Now, not all workloads are HTTP (including HTTPS in this bucket). Apart from other L7 protocols like RPC protocols, there could be simple direct TCP connections for different usecases.

How do we proxy a TCP connection?

The problem is obvious: there is no metadata pointing to where a connection should go to.

If you generally search the web for TCP proxies, you will realize that most TCP proxies are designed to proxy requests to a single destination, that is, a single fixed ip-port combination.

So, if you want to proxy connections to multiple destinations, you need to assign or configure a relevant port on the TCP proxy for each destination.

Clearly, this is problematic:

  1. This doesn't scale.
  2. You now need to correctly route source requests to the right port.

All in all, this simple approach to TCP proxying can't work. We should be able to listen at a single port and forward to different destinations. But, how do we do it?

3. Getting traffic to the TCP proxy

First, let's see how traffic is routed to the proxy. There is no environment variable that can do this obviously. In this Istio blog post, we see that the secret is actually IPTables.

Reproducing the most important rules relevant to outgoing connections from that blog post:

-A OUTPUT -p tcp -j ISTIO_OUTPUT
-A ISTIO_OUTPUT ! -d 127.0.0.1/32 -o lo -j ISTIO_REDIRECT
-A ISTIO_REDIRECT -p tcp -j REDIRECT --to-ports 15001

We can see that the logic is quite simple. All outgoing tcp connections are redirected to a single port 15001, which is managed by Envoy.

Aside, there are similar rules for all in-coming connections too:

-A PREROUTING -p tcp -j ISTIO_INBOUND
-A ISTIO_INBOUND -p tcp -m tcp --dport 80 -j ISTIO_IN_REDIRECT
-A ISTIO_IN_REDIRECT -p tcp -j REDIRECT --to-ports 15001

which are selected by the local service port number.

So, now we see that all incoming and outgoing connections are being redirected to a single port on the Envoy proxy.

By the way, the story is not so simple. There is an alternative: TPROXY. This is an alternative approach, instead of using iptables REDIRECT, there is now different target called TPROXY which does something similar. The difference being that TPROXY does not actually change the packet destination address. However, you need to open the listening socket on your proxy with a particular option set, (SOL_IP, IP_TRANSPARENT) to be able to process these packets. (More on this later.)

But, what next? How does the proxy route these connections?

4. Understanding traffic at the TCP proxy

Istio's docs on traffic routing detail how information from various layers, like HTTP headers and TLS headers are used. However, we are interested in plain TCP traffic. The docs say that only the original destination/port are known to the proxy, but how?

The answer lies in this Stackoverflow QA: SO_ORIGINAL_DST from getsockopt.

The general structure of the getsockopt syscall is as follows:

getsockopt(fd, level, option, *data, *len)

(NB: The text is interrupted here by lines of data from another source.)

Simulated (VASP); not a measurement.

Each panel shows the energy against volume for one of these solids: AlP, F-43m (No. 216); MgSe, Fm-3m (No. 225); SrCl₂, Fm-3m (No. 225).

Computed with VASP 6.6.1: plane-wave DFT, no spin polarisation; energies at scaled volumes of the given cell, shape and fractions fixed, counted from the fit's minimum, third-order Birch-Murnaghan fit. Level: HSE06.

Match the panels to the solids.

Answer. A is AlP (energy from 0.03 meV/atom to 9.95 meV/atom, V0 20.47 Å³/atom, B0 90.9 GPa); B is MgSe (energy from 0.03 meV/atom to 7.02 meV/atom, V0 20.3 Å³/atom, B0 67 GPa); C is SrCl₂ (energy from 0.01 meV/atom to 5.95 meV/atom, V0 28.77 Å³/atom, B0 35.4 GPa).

You need to specify options using a combination of 2 parameters: level and option. There is a corresponding setsockopt that maybe more familiar to readers.

The basic socket level options are set using level SOL_SOCKET. For example, the option (SOL_SOCKET, SO_REUSEPORT) can be used to allow multiple listeners at the same port.

So, according to the Stack Overflow answer, we need to getsockopt(SOL_IP, SO_ORIGINAL_DST) to read the original destination of the packet. (Note: if instead of REDIRECT, we used TPROXY, according to Envoy docs, this should still work).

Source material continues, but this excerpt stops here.